Slower performance on primary node

seb_alf · Fri Aug 25, 2023 2:37 pm

Hi,

we setup starwind vsan free in our lab.
We set up two server 2022, installed starwind vsan free onto them and setup a failovercluster.
Everything works really well except some performance anomaly we cant nail down.

We noticed having reduced performance on the primary node accessing the csvfs.
Write speeds in virtual containers and copying big files into the cluster volume, directly from the primary node, are way slower than on node 2. (unstable 30-240MB/s compared to stable 220-240MB/s)
Drive benchmark in VMs and generel performance also reflect this behavior.

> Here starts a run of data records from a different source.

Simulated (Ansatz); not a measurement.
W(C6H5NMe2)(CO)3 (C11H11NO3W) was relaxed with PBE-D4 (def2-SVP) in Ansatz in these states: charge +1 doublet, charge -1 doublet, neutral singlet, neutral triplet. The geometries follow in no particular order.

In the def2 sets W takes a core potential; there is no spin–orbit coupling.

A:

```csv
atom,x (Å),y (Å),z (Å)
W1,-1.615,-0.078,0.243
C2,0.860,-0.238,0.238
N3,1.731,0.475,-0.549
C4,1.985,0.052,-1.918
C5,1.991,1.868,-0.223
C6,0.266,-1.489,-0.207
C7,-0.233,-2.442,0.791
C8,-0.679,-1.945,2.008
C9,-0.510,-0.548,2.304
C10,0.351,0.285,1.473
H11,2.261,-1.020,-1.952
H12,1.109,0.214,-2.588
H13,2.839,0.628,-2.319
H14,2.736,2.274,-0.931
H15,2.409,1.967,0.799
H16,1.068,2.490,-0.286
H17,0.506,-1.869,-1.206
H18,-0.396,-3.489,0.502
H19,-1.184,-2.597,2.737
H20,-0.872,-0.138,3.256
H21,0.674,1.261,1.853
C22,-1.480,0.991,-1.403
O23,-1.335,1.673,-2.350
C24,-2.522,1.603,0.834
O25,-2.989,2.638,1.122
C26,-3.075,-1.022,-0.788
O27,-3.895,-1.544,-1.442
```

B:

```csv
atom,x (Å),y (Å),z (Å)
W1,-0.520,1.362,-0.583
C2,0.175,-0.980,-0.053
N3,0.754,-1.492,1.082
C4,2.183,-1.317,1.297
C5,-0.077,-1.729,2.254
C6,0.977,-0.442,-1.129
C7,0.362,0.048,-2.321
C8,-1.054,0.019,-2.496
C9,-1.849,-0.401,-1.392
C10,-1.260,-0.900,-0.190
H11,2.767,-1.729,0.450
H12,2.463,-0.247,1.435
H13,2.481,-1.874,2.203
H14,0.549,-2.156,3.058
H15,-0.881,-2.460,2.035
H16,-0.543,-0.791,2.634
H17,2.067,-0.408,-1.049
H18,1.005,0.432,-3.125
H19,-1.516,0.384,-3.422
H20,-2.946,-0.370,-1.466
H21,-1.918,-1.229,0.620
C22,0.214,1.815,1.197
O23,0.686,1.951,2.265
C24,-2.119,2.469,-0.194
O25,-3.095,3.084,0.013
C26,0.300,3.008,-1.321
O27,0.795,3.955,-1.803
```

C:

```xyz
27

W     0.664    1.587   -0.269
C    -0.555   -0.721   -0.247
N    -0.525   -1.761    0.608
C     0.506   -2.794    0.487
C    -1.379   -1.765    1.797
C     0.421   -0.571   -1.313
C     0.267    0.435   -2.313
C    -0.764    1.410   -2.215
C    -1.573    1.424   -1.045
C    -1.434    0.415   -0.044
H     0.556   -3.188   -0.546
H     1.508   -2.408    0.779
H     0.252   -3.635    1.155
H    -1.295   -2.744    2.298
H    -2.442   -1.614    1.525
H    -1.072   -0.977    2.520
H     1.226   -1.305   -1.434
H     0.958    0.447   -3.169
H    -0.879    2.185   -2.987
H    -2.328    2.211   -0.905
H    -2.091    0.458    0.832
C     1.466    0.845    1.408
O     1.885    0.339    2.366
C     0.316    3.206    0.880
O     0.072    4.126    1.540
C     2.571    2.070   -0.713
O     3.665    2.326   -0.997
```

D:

We did test 3 different clusters with this, using different server plattforms and all did show this problem.
1. Ryzen 5 3600 using 3.0 NVMEs
2. Epyc 7252
3. Xeon E-2324G
2 & 3 used a 6G SATA Raid 1, on write through cached Adaptec SmartRAID 3102E-8i 2GB

-Using Version 8.0.15020.0 & 8.0.15159.0

We used different hardware on all those setups except using the same network card models:
-Broadcom 25Gb 2-Port PCIe Adapter P225P
-Using 25g direct attached cables
-We tried swapping those with different cards of the same model

The Sync between the nodes seem fine, its just node-1 accessing its cluster storage slower.
This issue even persists if we shutdown node-2.
We also set this up using both 25g ports on those cards as sync interfaces, it did split the load on both card but it didn't changed the behavior.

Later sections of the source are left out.